Key areas to consider

Key areas where current travel policies seem to fall short are:

  • Granting extra time off to employees to compensate for travel outside of working hours
  • Allowing partners or family to accompany them on selected trips
  • Incorporating leisure time during business trips.

Another way to provoke a positive mental mindset, particularly for the experienced and frequent traveller – is to give them the freedom of choice – who they use, how long they stay and whether they even travel at all!

Being involved in the decision-making around whether to travel or not was the fourth most significant travel policy guideline contributing to employee well-being. With this in mind, the customisation of the travel policy to accommodate the specific needs of the roaming nomad worker is also well worth considering.

Re-writing the rules

Regardless of just how much autonomy you are willing to provide – ensure that the rules of engagement are distinctly defined so that risk to both business and the traveller is minimised. Be very clear.

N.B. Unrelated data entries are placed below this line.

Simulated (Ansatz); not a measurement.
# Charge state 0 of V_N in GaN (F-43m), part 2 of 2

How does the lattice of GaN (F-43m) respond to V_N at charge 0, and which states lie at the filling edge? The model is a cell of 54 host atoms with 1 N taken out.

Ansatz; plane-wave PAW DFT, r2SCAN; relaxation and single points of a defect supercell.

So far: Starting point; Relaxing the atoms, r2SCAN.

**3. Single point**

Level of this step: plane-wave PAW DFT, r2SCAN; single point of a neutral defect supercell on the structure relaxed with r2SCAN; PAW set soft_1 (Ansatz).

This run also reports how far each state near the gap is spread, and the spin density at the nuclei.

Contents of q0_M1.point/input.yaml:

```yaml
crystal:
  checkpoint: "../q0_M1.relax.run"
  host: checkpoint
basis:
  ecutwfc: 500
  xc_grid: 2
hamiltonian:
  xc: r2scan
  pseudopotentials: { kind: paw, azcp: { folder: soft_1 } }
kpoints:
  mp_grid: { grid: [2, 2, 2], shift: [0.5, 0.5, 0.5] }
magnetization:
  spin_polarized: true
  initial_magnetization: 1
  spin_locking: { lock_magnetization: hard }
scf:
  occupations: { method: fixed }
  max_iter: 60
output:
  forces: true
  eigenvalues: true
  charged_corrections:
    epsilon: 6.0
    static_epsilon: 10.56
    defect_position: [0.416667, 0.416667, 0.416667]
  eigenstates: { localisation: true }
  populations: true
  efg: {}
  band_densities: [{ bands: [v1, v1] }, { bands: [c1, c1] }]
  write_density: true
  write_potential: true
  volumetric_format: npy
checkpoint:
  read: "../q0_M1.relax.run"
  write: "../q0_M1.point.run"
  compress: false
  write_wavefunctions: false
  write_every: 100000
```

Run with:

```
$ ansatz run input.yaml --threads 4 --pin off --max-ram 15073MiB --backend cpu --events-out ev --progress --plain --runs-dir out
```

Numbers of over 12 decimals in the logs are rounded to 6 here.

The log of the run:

  • Introduction/objective– Explain the goals and set expectations for all employees travelling for business
  • Approval/pre-approvals– Specify which travel requests require pre- or special approvals
  • Booking/reservations– Detail how and when travellers can add personal travel days to a business trip
  • People risk management– Define the duty of care protocols and safety guidelines relating to the leisure portion of the trip
  • Spending/T&E/expense guidelines– Clarify what is covered and what is not and make clear who will be responsible for payment which expenses
  • Transportation guidelines– This should cover rules for travel companion trips, insurance requirements, and accidents.

A suitably constructed travel policy can be an important tool in attracting and retaining the right people for roles in which business travel is required. It is an opportunity to demonstrate organisational understanding and respect for the personal demands that this lifestyle generates.